One way to create 240V AC is to "find" two out of phase 120V outlets.

My question is HOW does an electrician establish which outlets will have what phase relationship? Can I measure these phase relationships at the level of the circuit breaker box, rather than searching the house for pairs that create 0v versus 240v?

Best Answer

How it's done by electricians is that they are familiar with the busing inside the service panel in question, and they know what they're punching down into. Also, anytime phase matters, they are using a multipole breaker (or at least handle-ties) which enforce phase choice for them, via keying.

Generally, there are only four different regimes: the standard alternating stabs (CH, BR, QO, HOM, Siemens), standard with space-straddling (GE and FPE), side-by-side busing (Pushmatic), or both-at-once busing (Zinsco). Pushmatic is obsolete, and FPE and Zinsco are dangerous.

By the way, in a modern North American/Philippine panel, prudent choice of circuit breaker and respecting keying will guarantee correct attachment to the prefab buses. On the other 5 continents, breakers are often "DIN Rail" mounted and hand-hardwired on both sides, meaning miswiring is possible.

Don't even think about it

What you're trying to do there is extremely bad at a variety of levels.

And it isn't going to work anyway, because the outlets you're trying to tap can't possibly deliver enough power. Not by a long stretch.

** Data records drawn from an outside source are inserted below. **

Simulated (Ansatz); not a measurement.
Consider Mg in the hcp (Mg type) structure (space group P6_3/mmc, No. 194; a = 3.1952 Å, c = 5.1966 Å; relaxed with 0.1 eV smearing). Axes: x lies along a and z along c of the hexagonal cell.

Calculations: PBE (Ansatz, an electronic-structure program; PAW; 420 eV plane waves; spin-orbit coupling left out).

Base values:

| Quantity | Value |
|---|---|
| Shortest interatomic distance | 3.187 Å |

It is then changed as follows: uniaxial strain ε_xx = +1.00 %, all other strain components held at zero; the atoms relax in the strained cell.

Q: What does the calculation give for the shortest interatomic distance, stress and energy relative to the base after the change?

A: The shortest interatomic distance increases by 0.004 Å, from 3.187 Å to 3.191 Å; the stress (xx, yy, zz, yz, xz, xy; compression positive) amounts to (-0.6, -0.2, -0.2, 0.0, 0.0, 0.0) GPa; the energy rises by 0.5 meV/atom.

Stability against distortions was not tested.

The best you can hope for is to rearrange the dryer's wiring so its heating unit runs on 120V instead of 240V (whilst the tumble motor and controls continue to get 120V). This will give 1/4 the heat, so drying will take much longer, but will draw within the delivery range of a 120V outlet.

You could also do something outlandish with AC-DC-AC double conversion using fully isolated DC supplies, but we're over the moon at this point, and it would be cheaper just to pay the landlord to fit a 240V circuit. (And no, you can't run the heating element on DC because the switchgear can't handle that because DC is a very nasty customer above about 40V.)

Buying an electric dryer was just a bad idea. Sell it on Craigslist and get a gas dryer and hook it up the normal way. If you weren't paying attention when you bought the dryer, welcome to the world of people who bought 3-phase machine tools without thinking that mattered.

Why suicide cords don't work

The first problem is one they share with any cord that has 2 male connections (like a generator cord built by someone who has apparently not heard of inlets): When one is plugged in, the other is lethal. Even if they are on opposite poles, you can't rely on unplugging the load first, because someone might knock out a cord by mistake.

Then you have the various sides of the circuit not running together in the same cable - making a big loop. (This blindsides DC electronics people everytime because it doesn't matter in DC). AC circuits throw considerable EMF. That's why we run conductors together, so the EMF cancels out. And this is a lot of current - a reed switch can operate on 10 ampere-turns, and you'll have 23 ampere-turns anywhere along the wire! Everything in the middle becomes the core of a transformer. This causes vibration, wire chafing and eddy current heating on anything nearby that's metallic. Like the receptacle itself! This vibration and heating takes energy, which reduces the effective capacity of the circuit.

Length is also an issue. Unequal lengths means phase and echo differences, that can themselves cause wire heating. It's complicated, but another energy loss.

There's just not nearly enough power on the circuits. A typical 120V outlet is good for 1800W intermittent, and your dryer is pulling 5600W or so continuous, which calls for a 125% derate, so 5600W becomes 7000W.

Even paralleling two 1800W circuits to make 240V, you're still only at 3600W - not even close.

I gather this isn't for a one-time use, so now you have the problem of routing all these cables. I gather the core issue is that a landlord won't give permission for a 240V connection, so I gather they won't give permission to fish or run Legrand Wiremold all over the walls, so no competent wiring method will be possible. So this becomes an ad-hoc connection with extension cords draping across doorways, which is a wretched fire hazard. This problem will also haunt the AC-DC-AC conversion method. The only way that can work is if a huge storage battery is involved, but 5600W for an hour is a whole lot of storage.